CIOs talk. Does anyone listen?
A lack of clout in departments' roundtable discussions must stand out clearly — even to those outside the federal IT community.
In a spy movie, an interrogator might say "We have ways of making you talk."
Teri Takai, the Defense Department’s CIO, told a House subcommittee that she's got her ways to make people listen.
The CIO doesn't hold any DOD purse strings. The military branches spend their IT money any way they like, and honestly, no one really has to listen to her opinion. But Takai said the CIO gets into the purse in other ways. “There are any number of processes" in DOD that review spending, and her office does have a role in that, she said.
However, the lack of clout must stand out clearly—even to those outside the federal IT community.

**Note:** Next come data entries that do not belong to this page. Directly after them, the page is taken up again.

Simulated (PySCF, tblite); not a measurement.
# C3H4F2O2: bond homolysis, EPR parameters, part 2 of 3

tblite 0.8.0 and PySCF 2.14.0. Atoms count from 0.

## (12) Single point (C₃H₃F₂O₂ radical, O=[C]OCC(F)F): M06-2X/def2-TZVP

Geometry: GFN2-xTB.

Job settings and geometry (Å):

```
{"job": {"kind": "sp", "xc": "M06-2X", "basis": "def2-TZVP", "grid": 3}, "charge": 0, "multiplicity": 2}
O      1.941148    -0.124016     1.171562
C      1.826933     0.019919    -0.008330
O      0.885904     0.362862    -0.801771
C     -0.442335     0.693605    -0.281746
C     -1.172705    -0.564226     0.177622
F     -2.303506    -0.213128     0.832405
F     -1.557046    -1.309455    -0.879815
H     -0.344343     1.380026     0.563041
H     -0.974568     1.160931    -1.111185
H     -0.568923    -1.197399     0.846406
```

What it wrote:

Rep. Mac Thornberry (R-Texas), chairman of the Armed Services Committee’s Emerging Threats and Capabilities Subcommittee, said it best to Takai during the April 6 hearing:
“The first question that leaps out to me is, do you have the authority to do your job,” Thornberry said bluntly. "You're there to strategize and guide, but they don’t have to listen to you,” he said, referring to the other services’ decision-makers.
It’s a sticking point for CIOs across government. Is the CIO seen as an advisor with a deep grasp of technology and how agencies can use it to solve problems and carry out their missions? Or as a technology junkie who has a higher status in the agency pecking order only because of a law (the Clinger-Cohen Act) from the 1990s?
Takai smiled back at Thornberry though, as if to subtly tell the chairman his assertion is right. Yet, she began to describe the CIO’s policy influence, her program reviews, and her role in the Pentagon’s procurement and investment decisions.
“We do have opportunity certainly to weigh in,” she said.
Nevertheless, Thornberry comes back to his main point with his second question to Takai.
“How often is your organization’s judgment overridden?” he asked.
She said she didn't know, but smiled the subtle smile again.